UFC lightweight champion Eddie Alvarez, left, and featherweight champion Connor McGregor pose for photos during a news conference for UFC 205, Tuesday, Sept. 27, 2016, in New York. McGregor and Alvarez will headline the first UFC card to be held in the state since the state legislature legalized the sport earlier this year. UFC 205 is scheduled for Nov. 12.

The UFC 202 Weigh-ins

Welterweight Conor McGregor flexes and yells on the scale as he readies to face opponent Nate Diaz during the UFC 202 weigh-ins at the MGM Grand on Friday, August 19, 2016. Launch slideshow »

NEW YORK — With mixed martial arts finally legal in New York state, the Ultimate Fighting Championship had a rare opportunity to make a splash with its Madison Square Garden debut this Nov. 12.

Putting together a great card was a must. The UFC succeeded, posting a parade of current and former champions.

But adding Conor McGregor pushed it over the top.

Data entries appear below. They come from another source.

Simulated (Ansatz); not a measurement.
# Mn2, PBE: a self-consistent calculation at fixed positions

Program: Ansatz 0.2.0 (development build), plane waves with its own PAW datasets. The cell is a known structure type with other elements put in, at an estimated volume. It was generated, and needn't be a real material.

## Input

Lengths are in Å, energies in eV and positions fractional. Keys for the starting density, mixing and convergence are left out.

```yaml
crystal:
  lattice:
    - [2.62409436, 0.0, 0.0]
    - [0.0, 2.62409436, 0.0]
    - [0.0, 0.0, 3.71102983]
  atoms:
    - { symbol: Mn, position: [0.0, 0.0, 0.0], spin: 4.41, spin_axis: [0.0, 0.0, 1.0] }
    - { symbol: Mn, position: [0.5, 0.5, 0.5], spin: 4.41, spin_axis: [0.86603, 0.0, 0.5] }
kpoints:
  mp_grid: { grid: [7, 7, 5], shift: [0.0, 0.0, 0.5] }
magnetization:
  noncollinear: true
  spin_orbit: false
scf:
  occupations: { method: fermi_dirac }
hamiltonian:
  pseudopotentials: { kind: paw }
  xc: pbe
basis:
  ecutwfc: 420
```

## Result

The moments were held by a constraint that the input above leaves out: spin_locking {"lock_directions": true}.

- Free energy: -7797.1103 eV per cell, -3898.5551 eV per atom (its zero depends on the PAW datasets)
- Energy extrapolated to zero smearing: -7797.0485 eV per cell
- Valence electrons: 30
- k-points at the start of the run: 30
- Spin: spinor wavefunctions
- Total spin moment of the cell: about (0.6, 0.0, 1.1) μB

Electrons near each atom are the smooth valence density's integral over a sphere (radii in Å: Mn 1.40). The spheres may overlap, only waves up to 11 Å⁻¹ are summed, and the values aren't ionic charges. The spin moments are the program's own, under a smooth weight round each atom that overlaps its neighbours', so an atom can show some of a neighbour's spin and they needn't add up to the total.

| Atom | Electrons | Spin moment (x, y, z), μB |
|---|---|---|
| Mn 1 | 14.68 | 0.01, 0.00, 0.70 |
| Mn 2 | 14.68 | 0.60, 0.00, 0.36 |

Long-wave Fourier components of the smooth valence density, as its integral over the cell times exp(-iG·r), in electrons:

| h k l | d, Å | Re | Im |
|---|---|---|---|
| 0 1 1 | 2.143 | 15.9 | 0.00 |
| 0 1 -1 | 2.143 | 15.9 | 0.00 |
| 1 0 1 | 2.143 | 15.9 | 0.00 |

McGregor, an Irishman who is the biggest star in the UFC — mouthy, brash and tremendously talented — was in solid form at the Garden on Tuesday night at the official announcement of the card.

“The Irish, we built this town,” he said. “Now we’re coming back to claim what’s ours.”

When his opponent, Eddie Alvarez, made a rejoinder, McGregor replied: “You going to do something over there? I run New York, I run this whole city.” He also predicted a victory in one round, eliciting chants of “Conor, Conor” from the rowdy throng of fans admitted to the news conference.

McGregor, the featherweight champion, will be attempting to be the first fighter in UFC history to hold two belts at once by taking on Alvarez, the lightweight champion. Oddsmakers list McGregor as the slight favorite. Of the two belts, McGregor boasted, “I’m going to wrap one about one shoulder and one on the other.”

After Ronda Rousey’s loss last November, McGregor has become the sport’s biggest star, flamboyant in and out of the ring. In a characteristic move, he declined to defend his featherweight belt after winning it last December, instead making two forays into a weight class two levels higher. His loss in the first bout, to Nate Diaz in March, threatened to tarnish his luster, but he avenged the loss in August in a close decision.

“That fight was five weeks ago,” McGregor said Tuesday. “I came out of that fight fresher than when I went in. Look at his face. Nate will never look the same.”

There are two other championship fights on the Garden card for November, a statement of intent from a promotion that usually likes to spread out its big bouts. Tyron Woodley, who upset Robbie Lawler to take the welterweight crown in July, will make his first defense against a formidable opponent, Stephen Thompson, who has won seven straight fights, several of them with panache. And the women’s strawweight champion, Joanna Jedrzejczyk, will put her perfect record on the line against a fellow Polish fighter, Karolina Kowalkiewicz.

There is also a long list of former champions lined up to fight at the Garden, including Miesha Tate, Frankie Edgar and Chris Weidman, as well as 37-year-old Rashad Evans, a light heavyweight from Niagara Falls, New York, who has retained his popularity despite his best days seemingly being well behind him. Donald Cerrone, known as Cowboy, never a champion but a longtime fan favorite, is in the lineup, too.

Though it finally won its longtime fight to legalize mixed martial arts in New York state, and was recently sold to the talent giant WME-IMG for $4 billion, the UFC is in a period of uncertainty inside the ring. Several accomplished, popular champions have recently lost their belts, including the heavyweight champion Fabricio Werdum, Luke Rockhold, Rafael dos Anjos and Lawler. The new champions are lesser known and, in some cases, seemingly little more than journeymen.

Alvarez’s knockout victory over dos Anjos in July was dismissed by McGregor. “He got blessed with a lucky shot,” McGregor said. “His UFC career has been horrendous. That’s why he took this fight for the money he got for the last fight. That says it all.

“He’s broke and he’s desperate.”

Rousey lost her belt to Holly Holm, who lost it to Tate, who in turn lost it to Amanda Nunes. The supremely talented Jon Jones returned from a suspension after a hit-and-run accident, won a bout and then was promptly hit with a doping violation.

That means that McGregor is increasingly important to UFC, which perhaps explains why he has not been pressed to defend his featherweight belt yet.

Asked at one point what he was worth to the company, McGregor brayed, “4.2 billion dollars.” The vociferously favorable crowd reaction seemed to confirm every cent of it.